The special effects are a letdown. The ghostly hand reaching out of the TV-set looked too much like animation as did the very fake looking tornado, which appeared almost like it had been drawn in via black magic marker directly onto the film negative. The flying toys in the children’s room had a bit of an animated quality and the scary tree that sat outside the boy’s window looked too odd and not like any typical tree I’ve ever seen. It’s also disappointing that we never see this other dimension that Carol Ann gets trapped in we observe objects going in and out of it, returning with some sort of weird red substance that resembled raspberry jello, but the viewer really should’ve experienced this unique other world with the characters that go through it.

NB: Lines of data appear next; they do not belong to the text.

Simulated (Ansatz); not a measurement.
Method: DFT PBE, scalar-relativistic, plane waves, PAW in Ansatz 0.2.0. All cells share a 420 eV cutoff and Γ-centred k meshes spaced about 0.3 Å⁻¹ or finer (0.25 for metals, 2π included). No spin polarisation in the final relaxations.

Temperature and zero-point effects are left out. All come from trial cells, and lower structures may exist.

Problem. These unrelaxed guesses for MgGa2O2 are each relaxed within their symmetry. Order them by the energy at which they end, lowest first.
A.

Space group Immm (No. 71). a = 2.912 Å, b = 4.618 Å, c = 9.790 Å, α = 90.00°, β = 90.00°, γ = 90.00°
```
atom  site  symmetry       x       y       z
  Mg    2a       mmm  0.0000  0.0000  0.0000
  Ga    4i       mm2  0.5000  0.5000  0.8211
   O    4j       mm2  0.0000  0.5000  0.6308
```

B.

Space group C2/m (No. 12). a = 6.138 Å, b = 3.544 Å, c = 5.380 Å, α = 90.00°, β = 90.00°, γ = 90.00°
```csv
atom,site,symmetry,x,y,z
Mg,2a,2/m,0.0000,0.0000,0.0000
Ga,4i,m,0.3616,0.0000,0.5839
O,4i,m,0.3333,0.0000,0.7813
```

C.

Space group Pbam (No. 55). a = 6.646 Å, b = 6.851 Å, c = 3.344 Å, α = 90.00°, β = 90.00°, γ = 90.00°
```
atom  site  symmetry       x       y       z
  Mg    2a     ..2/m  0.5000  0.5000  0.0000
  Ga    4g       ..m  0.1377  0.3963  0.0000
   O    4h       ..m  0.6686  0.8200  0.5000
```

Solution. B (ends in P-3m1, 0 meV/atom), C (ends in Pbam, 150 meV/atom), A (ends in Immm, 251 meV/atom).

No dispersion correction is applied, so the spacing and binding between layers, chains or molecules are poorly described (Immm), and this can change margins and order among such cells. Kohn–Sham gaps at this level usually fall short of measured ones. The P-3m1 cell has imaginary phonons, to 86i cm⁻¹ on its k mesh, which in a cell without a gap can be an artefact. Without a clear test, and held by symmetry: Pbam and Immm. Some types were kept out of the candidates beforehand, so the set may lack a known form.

The TV stations signing off for the night while playing the National Anthem is something today’s audiences won’t understand as everything is 24-hours, but in the old days stations only broadcast during the day, but even here it’s a bit questionable. I was around in the early 80’s where most stations, especially in the big cities, were already running programs 24 hours a day making the sign-off angle, which is very prominently featured, dated even for then. Also, when stations did sign-off as I remember it would be a black screen that you’d see and not just static like it gets portrayed here. There was also such thing as cable back then making the prospect of static even less likely and you’d think a family that could afford a nice house like that would also have enough for a cable box.

Spoiler Alert!

The ending is a bit problematic as it has the two young kids returning to sleep in the bedroom that was once haunted. This is because Tangia states that the home has been ‘cleaned’ of the ghosts, but turns out not to be true. In either event I can’t imagine an adult let alone a kid being able to relax, or even step one foot in a room that had so many freaky things happen in it. I’d think the parents would be too nervous to even let them go in, so seeing the kids back in there like what occurred before was ‘no big deal’ proves unrealistic to say the least.

My Rating: 7 out of 10

Released: June 4, 1982

Runtime: 1 Hour 54 Minutes

Rated PG

Director: Tobe Hooper

Studio: MGM

Available: DVD, Blu-ray, Amazon Video, YouTube

My Friends Need Killing (1976)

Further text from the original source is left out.